Schaeffler Sondermaschinenbau is standardising electrical designs across its numerous locations – with the help of Eplan software. The company has 1,700 employees across 13 locations, making it one of the major players in the machine building sector. Until now, however, it has had just one major customer – the rest of the Schaeffler Group, which has 84,200 employees at 170 locations worldwide and a turnover of €14.4 billion.
The exceptional knowhow and expertise of Schaeffler Sondermaschinenbau is, however, now being made available to customers outside the Group. Director Bernd Wollenick says, “We’re opening up new fields of activity and customer target groups. The focus is on assembly and testing systems as well as processing machines for grinding and honing. We will also be drawing on our product knowledge in the areas of robotics, vision and handling systems, and production IT.”
The decision to offer services outside the Schaeffler Group is one of the key factors driving the standardisation of electrical design software across the company’s sites. Many of these were already using Eplan software, but in slightly different ways.
A project team of key users is responsible for the standardisation programme and Stefan Vietz, an electrical design engineer at Schaeffler Sondermaschinenbau, comments “We’re developing a common, harmonised infrastructure using the Eplan Platform, which will enable us to collaborate worldwide. It will allow us to deploy our capabilities in the best possible way and increase flexibility at our development sites.”
As part of the standardisation process, the project team is following global codes and norms, particularly EN 81346. Team member, Sascha Jäger explains, “We have developed code-compliant templates that are accessible to all employees, including those in manufacturing. Basic information such as equipment identification and plant/location assignment are standardised, along with device management. It goes almost without saying that every component is also stored in the ERP system with all of its relevant data”.
The team has created macros for frequently used devices with a clear goal in mind. “To each device, we assigned a comprehensive data set,” continues Jäger, “as this makes manufacturing easier. Our guiding principle is that whoever needs data should be able to access it easily. This is important because, in the future, we expect more and more external customers to be requesting data for purposes like the preliminary system acceptance.”

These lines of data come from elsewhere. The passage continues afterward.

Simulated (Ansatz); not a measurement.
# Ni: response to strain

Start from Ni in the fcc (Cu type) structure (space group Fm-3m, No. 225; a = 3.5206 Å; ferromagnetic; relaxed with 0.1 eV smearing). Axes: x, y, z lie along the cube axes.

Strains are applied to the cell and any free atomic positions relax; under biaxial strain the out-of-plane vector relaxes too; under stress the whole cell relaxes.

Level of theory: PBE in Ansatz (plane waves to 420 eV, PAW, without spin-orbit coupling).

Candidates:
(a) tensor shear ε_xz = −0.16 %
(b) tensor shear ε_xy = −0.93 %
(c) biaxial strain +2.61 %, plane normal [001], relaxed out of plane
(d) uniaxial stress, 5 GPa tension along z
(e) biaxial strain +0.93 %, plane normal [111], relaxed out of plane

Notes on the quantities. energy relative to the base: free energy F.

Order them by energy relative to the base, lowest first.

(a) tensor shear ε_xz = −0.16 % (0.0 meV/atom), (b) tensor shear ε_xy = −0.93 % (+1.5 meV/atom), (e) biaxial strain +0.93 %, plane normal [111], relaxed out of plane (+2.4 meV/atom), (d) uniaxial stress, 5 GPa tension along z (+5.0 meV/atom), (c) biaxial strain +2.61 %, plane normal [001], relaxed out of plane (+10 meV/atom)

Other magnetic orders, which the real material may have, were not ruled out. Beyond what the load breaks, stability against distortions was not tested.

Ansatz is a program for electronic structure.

In Bühl, Schaeffler Sondermaschinenbau is already using Eplan Pro Panel to create 3D designs for control cabinets and, in the future, Pro Panel will be used worldwide since its advantages are significant. Jäger gives an example. “If the designer places a frequency inverter on a mounting panel, the drilling pattern is automatically stored, and the data can be transferred to a Perforex system as a DXF file. This saves time in both design and production.”
The next steps planned include transferring data from Pro Panel to external wire fabricators. Vietz says: “We will then receive labelled wires with end sleeves, or finished wire sets. This saves a lot of time, especially for projects using the American UL standard.”
Right now, key users are testing Eplan eVIEW for support during commissioning. Jäger notes, “The production department or the commissioning technician can call up the schematics on a tablet computer and view the details directly. There is no longer any need to print out the schematics and the latest data is always at hand.”
Vietz adds, “With Eplan eVIEW, the commissioning technician can use the redlining function to directly mark where they’ve made onsite changes. Three or four commissioning technicians can work on a system at the same time and always have the same documentation status in front of them. This also facilitates communication with the programmers – and not just during commissioning.”
Two years after starting the project, the key users don’t yet think they’ve reached their goals, but they’re definitely on the right track. Major steps towards standardisation have been completed. Schaeffler Sondermaschinenbau has successfully positioned itself in the external market, and its first systems have already been delivered to customers outside the Schaeffler Group.